WaPo columnist Richard Cohen argues that Mike Huckabee owes us an explanation of how his faith is going to affect his policies. You see, according to Cohen, in a democracy we argue, and you can’t argue about something held on faith, so we need to know what Huckabee won’t let us argue about.

I’d like to know what Cohen won’t let us argue about. As is evident from this passage, the authority of science is pretty close to the top of the list:

When Huckabee says he favors the teaching of intelligent design in public schools, he’s taking a distinctly religious position. Intelligent design has no basis in science. And when any issue, any question, becomes a matter of faith, it means it cannot be argued. That’s not what we do in a democracy. We argue about everything. (This column is my modest contribution.)

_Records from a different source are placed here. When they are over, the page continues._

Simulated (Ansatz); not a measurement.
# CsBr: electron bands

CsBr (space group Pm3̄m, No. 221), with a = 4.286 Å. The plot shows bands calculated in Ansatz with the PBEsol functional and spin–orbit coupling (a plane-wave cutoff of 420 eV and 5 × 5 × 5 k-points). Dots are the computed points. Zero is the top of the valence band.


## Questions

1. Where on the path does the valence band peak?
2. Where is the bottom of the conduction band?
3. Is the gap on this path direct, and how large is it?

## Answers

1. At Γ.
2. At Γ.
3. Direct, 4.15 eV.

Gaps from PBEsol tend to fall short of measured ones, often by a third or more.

First of all, I doubt that Huckabee argues that we should teach I.D. instead of evolution, but rather both. In other words, he encourages discussion (which Cohen apparently can’t distinguish from argument).

And then there are all the "self-evident truths" (both those in the Declaration and those that are ordinarily the subjects of pious belief by right-thinking bicoastal elites): can we argue about or discuss them, or are they off limits?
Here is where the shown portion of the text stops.